Facebook: Fool’s gold for fad lovers
DAVID ROEDER THE CURIOUS INVESTOR DROEDER@SUNTIMES.COM January 8, 2011 10:32PM
Updated: August 4, 2011 4:20PM
So you think Facebook will be a great vehicle for investors to make money? Get your cash ready and then party like it’s 1999, because you’ll be making the same mistake people did back then.
The end of the last century was the time of the Internet bubble, when companies with dubious business strategies attached “dot-com” to their names. The ruse helped them raise investors’ money without having to report actual profits or prospects for any. Webvan is one example that comes to mind.

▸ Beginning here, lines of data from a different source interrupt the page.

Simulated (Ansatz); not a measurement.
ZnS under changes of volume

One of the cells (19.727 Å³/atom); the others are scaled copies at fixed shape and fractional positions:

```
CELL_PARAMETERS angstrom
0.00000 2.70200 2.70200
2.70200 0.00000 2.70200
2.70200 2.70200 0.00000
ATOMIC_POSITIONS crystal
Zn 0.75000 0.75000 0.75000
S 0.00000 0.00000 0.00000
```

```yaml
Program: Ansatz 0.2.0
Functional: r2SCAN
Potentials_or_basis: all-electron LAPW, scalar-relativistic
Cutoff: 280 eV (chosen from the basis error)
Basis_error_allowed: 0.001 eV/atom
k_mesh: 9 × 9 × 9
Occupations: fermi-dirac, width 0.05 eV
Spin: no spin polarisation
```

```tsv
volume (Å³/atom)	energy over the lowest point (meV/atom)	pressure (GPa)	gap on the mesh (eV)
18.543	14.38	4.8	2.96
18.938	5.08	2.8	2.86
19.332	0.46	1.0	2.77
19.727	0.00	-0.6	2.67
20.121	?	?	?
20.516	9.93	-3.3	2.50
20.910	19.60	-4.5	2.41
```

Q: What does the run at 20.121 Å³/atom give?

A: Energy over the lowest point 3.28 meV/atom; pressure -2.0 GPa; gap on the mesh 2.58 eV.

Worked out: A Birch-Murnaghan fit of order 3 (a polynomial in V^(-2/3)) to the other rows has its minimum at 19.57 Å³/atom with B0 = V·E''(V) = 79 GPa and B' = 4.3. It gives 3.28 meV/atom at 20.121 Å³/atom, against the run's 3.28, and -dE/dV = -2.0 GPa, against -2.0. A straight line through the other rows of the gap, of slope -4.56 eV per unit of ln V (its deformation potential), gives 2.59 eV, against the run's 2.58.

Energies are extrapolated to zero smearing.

But in the case of those companies, mostly long gone, at least they had to publish their financials. Facebook isn’t even going that far as its teams with Goldman Sachs (GS) to draw in $1.5 billion in outside cash.
In doing so, it is issuing only the barest financial details, unaudited. It’s an act of titanic chutzpah by Facebook founder Mark Zuckerberg to offer just a peek-a-boo look at the company while soliciting interest from well-heeled elites.
The argument can be made that nothing is wrong because the Goldman clients are consenting adults who can afford the risk. But the Facebook-Goldman axis is designed to generate buzz toward a possible initial public offering in 2012. Its private shares are traded in secondary markets, which draw the unwary even before the doors are thrown open to the general public. What better time to pump up the values than when Facebook has surpassed Google as the most visited site on the Internet, when its founder has inspired a hit movie and been named Time magazine’s “man of the year.”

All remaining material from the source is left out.